I'm told some folk have used ISO transfer support, but when I last did
much work with the musb code, none of it was tested.


> > I don't see why not. Do you expect a problem with using it? You could
> > use MUSB in host or OTG mode and connect the camera to the MUSB port.
>
> Not quite, MUSB doesn't support the 'high bandwidth' flag, which most  
> usb webcams seem to use (even the puny 12mbit ones). Tested on the  
> MUSB port of my beagle and bf548.

Since "high bandwidth" is a mode restricted to 480 mbps hardware, I
think generic ISO transfer problems are more likely the issue than
anything related to isochronous video streams topping 8 MByte/second...
no 12mbit camera can possibly care about high bandwidth.

The integrated MUSB controllers (2430, OMAP3[45]xx) have hardware
support for "high bandwidth".  Technically, "high bandwidth" is when
you have a 480 Mbit/sec connection and it's issuing more than one
isochronous or interrupt packet per microframe (8 microframes/msec).
Those packet top out at 1 KByte each, ergo 8 MByte/second is the
most you can get without high bandwidth support.  Endpoints can issue
at most three such packets per microframe ... so, max 24 MByte/sec is
the most you can get *with* high bandwidth support.  (The USB 2.0
spec is self contradictory about whether you can have two streams
at that rate going concurrently.  One is clearly OK; two would exceed
the bandwidth reserved for periodic transfers, by around 3%.)
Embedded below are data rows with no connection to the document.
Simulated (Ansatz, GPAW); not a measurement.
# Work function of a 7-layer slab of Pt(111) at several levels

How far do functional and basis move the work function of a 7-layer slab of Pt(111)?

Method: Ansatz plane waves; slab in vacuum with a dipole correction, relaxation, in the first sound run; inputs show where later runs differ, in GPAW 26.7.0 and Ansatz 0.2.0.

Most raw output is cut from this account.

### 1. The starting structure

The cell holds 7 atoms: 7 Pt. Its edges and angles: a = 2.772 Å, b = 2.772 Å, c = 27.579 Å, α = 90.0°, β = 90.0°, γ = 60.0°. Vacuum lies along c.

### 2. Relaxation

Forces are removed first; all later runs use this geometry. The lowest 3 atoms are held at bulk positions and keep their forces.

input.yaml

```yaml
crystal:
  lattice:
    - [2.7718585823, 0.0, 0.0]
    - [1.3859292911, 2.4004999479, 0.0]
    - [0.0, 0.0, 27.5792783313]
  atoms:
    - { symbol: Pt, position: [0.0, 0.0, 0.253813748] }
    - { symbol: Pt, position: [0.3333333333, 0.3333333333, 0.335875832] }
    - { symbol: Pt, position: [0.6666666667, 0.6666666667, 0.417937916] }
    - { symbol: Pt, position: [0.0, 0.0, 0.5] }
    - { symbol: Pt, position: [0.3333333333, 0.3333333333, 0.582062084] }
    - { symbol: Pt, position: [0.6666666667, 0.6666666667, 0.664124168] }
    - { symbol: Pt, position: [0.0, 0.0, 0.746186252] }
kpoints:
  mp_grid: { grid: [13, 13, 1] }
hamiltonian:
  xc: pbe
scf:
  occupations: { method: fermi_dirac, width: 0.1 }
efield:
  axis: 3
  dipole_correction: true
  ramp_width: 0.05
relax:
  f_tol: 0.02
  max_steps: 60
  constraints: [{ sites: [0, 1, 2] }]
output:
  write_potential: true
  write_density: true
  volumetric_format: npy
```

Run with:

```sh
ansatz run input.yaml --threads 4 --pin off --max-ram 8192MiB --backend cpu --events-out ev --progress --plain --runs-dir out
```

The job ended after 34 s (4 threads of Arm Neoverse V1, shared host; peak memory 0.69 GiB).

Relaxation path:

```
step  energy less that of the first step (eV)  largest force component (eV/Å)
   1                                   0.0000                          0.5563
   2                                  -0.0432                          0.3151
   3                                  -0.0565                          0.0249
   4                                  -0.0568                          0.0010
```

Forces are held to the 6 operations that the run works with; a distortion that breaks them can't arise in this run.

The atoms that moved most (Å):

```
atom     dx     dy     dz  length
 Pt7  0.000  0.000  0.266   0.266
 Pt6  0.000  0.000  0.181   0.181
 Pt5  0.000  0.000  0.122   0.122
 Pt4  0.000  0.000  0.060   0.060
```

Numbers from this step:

So ... first, someone should get ISO to work well.  Start with full
speed webcams, which can do one 1023 byte packet per millisecond.
I think you'll need to make sure double buffering works right, and
tweak the default FIFO allocations a bit.

Then go to high speed webcams, and make sure that same code can work
eight times faster (one 1024 byte packet every microframe, you get an
extra byte).  Then it's time to work on the high bandwidth stuff.